Jacobsen also explains that fear should not prevent you from learning quantum mechanics.

Jacobsen now tells us that the spin accumulation can have a 2000+ times greater effect than the non-superconducting counterpart, and also shows us that there are Nano-Squids as well.

Jacobsen shows us basic matrix algebra

But! Using these equations she has found a peak in the density of states, the density of the triplets they love so much.

Jacobsen also wants to model her work. This requires very tough mathematics!

DOS in this case does not refer to the infamous Disk Operating System, but rather the famous Density Of States.

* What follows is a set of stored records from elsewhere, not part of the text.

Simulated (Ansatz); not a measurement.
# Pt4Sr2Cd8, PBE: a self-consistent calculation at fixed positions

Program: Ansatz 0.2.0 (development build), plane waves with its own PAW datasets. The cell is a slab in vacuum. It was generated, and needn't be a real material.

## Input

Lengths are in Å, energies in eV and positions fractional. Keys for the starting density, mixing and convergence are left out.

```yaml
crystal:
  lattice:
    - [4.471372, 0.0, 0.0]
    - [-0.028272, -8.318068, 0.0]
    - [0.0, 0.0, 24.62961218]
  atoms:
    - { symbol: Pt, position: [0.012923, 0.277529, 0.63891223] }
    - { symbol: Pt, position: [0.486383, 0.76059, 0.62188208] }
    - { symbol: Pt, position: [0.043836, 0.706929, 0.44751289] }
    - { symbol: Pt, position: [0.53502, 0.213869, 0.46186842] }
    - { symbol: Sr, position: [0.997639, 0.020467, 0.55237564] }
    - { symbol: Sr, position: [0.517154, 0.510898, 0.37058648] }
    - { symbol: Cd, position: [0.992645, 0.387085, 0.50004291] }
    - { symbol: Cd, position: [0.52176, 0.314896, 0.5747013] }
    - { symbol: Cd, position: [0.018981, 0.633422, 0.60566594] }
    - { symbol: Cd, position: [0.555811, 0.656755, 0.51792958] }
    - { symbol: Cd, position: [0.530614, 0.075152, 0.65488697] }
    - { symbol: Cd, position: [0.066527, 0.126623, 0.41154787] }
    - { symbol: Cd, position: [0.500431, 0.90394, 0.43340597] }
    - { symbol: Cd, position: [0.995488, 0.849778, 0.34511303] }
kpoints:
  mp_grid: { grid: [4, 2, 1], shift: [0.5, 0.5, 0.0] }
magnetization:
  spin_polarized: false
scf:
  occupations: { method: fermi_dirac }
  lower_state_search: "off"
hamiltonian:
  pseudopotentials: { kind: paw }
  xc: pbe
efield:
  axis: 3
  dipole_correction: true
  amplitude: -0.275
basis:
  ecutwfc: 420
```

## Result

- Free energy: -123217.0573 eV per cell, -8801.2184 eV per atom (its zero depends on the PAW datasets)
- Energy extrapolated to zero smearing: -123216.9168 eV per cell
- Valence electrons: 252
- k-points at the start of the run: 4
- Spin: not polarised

The problem is to find methods experimentally to find out if you have triplets or not

And now Jacobsen wants to know how to control them. Both herself and her team have worked hard on this research.

Spin triplet; two half-spin particles (electrons). We then have three allowed values of the spin component; ms = 0,1,-1

Now Jacobsen comes with some amazing details: If we have a triplet of electrons with equal spin, the decay time is independent of the magnetism.

Now comes an explanation of superconductivity, a concept known to have caused headaches worldwide.

the world record high-temperature superconductor is at 203 K, but the pressure is insane!! No gain in the higher temperature, some would argue!

Some of the metals surrounding it also has some superconducting properties but reaching this regime is tough as you need temperatures down to 10 K.

that is materials for superconductors

The materials used are typically Fe, Co, Ni and some heavy metals

Jacobsen now shows a photo of a superconductor material floating in a magnetic field. Smart people tend to use the term "quantum locking" when referring to this

Jacobsen works for QuSpin, a leader internationally within spintronics.

I wonder if they're able to do room temperature superconductors too?

And the lifetime of the spin is surprisingly short; less than a nanosecond. That's like a nanometer in time.

Spin-transfer torque has a limitation in that the current needs to be very high meaning that stuff gets warm.

Jacobsen is able to split the spins using spin-orbit coupling .

We can utilize this in spin imbalance materials; f.ex. in ferromagnetic materials which is used amongst others in memory applications

The spin is a quantum property and exists in two different half integer quanta; spin up and spin down. Plus minus 0.5.

Spintronics: Spin-electronics; an extra degree of freedom.

Another "Scotish" contribution

We have now begun with Sol Jacobsen who will speak about the future of information technology.